Let $\mathfrak{g}$ be a simple (complex) Lie algebra. Given an invariant bilinear form $\kappa : \mathfrak{g} \otimes \mathfrak{g} \to \mathbb{C}$, we can form the central extension $\hat{\mathfrak{g}}_{\kappa}$ of the loop algebra $\mathfrak{g}((z))= \mathfrak{g} \otimes \mathbb{C}((z))$. At least when $\kappa$ is an integral multiple of the basic form, this Lie algebra should integrate to a central extension $\hat{G}_{\kappa}$ of the loop group $G((z))$, where $G$ is the simply connected semisimple group with Lie algebra $\mathfrak{g}$.
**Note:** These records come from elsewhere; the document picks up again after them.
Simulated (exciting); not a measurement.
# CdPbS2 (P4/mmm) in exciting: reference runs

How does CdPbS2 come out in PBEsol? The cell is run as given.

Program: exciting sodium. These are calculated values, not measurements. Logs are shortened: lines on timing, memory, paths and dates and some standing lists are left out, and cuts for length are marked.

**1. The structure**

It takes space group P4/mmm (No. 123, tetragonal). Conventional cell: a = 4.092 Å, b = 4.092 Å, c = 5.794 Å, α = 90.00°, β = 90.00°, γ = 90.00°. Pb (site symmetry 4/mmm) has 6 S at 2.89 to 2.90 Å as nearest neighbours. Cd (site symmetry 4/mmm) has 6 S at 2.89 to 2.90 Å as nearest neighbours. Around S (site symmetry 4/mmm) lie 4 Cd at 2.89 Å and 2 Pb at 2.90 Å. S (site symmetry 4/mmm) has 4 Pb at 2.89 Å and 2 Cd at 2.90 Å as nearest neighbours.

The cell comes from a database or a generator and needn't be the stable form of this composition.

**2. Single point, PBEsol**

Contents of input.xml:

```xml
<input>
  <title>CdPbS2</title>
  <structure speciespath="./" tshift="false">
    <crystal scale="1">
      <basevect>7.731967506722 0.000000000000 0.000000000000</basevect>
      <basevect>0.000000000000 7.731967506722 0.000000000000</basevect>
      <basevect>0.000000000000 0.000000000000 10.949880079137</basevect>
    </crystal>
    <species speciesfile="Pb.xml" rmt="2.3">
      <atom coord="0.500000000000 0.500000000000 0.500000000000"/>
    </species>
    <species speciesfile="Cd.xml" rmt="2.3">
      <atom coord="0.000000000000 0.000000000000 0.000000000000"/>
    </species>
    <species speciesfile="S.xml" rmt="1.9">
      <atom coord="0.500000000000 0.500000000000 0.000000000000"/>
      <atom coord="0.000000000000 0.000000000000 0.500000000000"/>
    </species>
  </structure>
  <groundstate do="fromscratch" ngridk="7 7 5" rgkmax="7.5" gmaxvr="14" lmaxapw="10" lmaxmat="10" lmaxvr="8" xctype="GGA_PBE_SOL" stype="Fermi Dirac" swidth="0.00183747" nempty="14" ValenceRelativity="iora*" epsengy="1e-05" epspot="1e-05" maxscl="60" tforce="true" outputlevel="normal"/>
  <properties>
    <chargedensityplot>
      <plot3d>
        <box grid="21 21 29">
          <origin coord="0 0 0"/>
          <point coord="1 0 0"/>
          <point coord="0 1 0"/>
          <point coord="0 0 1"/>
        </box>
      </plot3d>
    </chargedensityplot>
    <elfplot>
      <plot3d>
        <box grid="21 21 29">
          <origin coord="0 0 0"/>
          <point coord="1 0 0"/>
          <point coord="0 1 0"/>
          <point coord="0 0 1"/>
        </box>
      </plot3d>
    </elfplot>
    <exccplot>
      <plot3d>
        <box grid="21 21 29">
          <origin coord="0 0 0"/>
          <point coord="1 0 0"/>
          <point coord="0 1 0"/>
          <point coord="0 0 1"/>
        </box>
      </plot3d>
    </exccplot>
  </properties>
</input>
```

Now suppose we have a smooth representation $V$ of $\hat{\mathfrak{g}}_{\kappa}$, where the generator of the central $\mathbb{C}$ acts by $1$. Now some people say that $V$ is integrable if there exists a representation $V'$ of $\hat{G}_{\kappa}$ such that $V$ is the differential of $V'$. Others say that $V$ is integrable if for every positive root $\alpha$ of $\mathfrak{g}$ and integer $n$, the elements $e_{\alpha} \otimes z^n$ act locally nilpotently (here $e_{\alpha}$ is the generator of the corresponding root space).
Do these two notions of integrability coincide?
We can add a further constraint into the picture. The multiplicative group $\mathbb{C}^{\times}$ acts on $\hat{G}_{\kappa}$ by loop rotation, so we can form the semidirect product $\hat{G}^{aff}_{\kappa}$ and consider positive energy representations of this group (i.e. representations such that the loop rotation $\mathbb{C}^{\times}$ has only nonnegative nonzero weight spaces). Is there any connection between these representations and the integrable representations of $\hat{\mathfrak{g}}_{\kappa}$? Looking through the literature it seems that integrable representations of $\hat{\mathfrak{g}}_{\kappa}$ and positive energy representations of $\hat{G}^{aff}_{\kappa}$ behave similarly, although I haven't been able to find a precise statement relating all these things.
Assuming the two notions of integrability coincide, can we always lift an integrable representation of $\hat{\mathfrak{g}}_{\kappa}$ to a positive energy representation of $\hat{G}^{aff}_{\kappa}$?